The Landscape Decisions Programme are delighted to announce the award of four new Policy Interface Fellowships to Dr Victoria Jenkins, Dr Leo Peskett, Dr Sophie Tindale, and Dr Martin Wilkes. The Policy Interface Fellowships are intended to support the integration of research on landscape decision-making into policy. The four Fellows will each oversee a unique project aimed at ensuring interdisciplinary research and policy interfaces are improved both for the current Landscape Decisions Programme projects and for future research in the area of landscape decisions.
Victoria Jenkins – “Integrating Evidence on the Benefits of Peatlands into Local Policy and Decision Making”
Victoria Jenkins is an Associate Professor of Law in the Hillary Rodham Clinton School of Law at Swansea University. Her research interests lie in environmental law, specifically legal approaches to sustainable land management and natural resource management, including the significance of ideas of landscape. She is particularly interested in these issues from a local and Welsh perspective.
Leo Peskett – “Coordinating natural capital planning at a regional level: how can existing and emerging tools help?”

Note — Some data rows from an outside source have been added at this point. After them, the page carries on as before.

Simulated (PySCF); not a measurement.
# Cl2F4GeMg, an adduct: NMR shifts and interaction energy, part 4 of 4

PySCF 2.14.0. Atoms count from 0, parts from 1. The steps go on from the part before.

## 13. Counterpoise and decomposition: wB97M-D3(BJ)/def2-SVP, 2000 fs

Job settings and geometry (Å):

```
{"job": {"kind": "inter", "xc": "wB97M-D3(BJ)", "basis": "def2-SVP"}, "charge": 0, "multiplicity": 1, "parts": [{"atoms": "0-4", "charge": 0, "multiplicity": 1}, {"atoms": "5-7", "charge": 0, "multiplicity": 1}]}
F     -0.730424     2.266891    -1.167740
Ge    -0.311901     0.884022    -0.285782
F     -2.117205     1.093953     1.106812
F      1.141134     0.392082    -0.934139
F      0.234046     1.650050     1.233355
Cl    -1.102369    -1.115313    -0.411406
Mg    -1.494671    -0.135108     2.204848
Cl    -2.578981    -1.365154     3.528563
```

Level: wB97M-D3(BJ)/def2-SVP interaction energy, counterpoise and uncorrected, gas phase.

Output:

Leo Peskett is a Senior Research Fellow in the School of Geosciences at the University of Edinburgh. He has over a decade of climate change research, consulting, and policy making experience at international and national levels within developing countries, and has been influential in the development of global policies to reduce emissions from deforestation.
Sophie Tindale – “What drives effective knowledge exchange between policy and research communities for landscape decisions?”
Sophie Tindale is a Research Associate in the School of Natural and Environmental Sciences at Newcastle University. She is an environmental social scientist with an interest in governance and management of natural resources. Her work focuses on using qualitative methods to understand stakeholder systems and behaviours in relation to policy implementation and decision-making.
Martin Wilkes – “Beyond ‘Good Ecological Status’: Making better use of freshwaters as sentinels of landscape functioning“
Martin Wilkes is a Senior Lecturer in the School of Life Sciences at the University of Essex. He is an ecologist with an industry background in data science, and is interested in data-driven explanations and predictions of biodiversity change. Utilising large (river basin to global) scale datasets, ecological theory, statistical programming and high performance computing, his work aims to support the environmental science and management communities find solutions to the challenges of maintaining biodiversity, food production and water security in a changing world.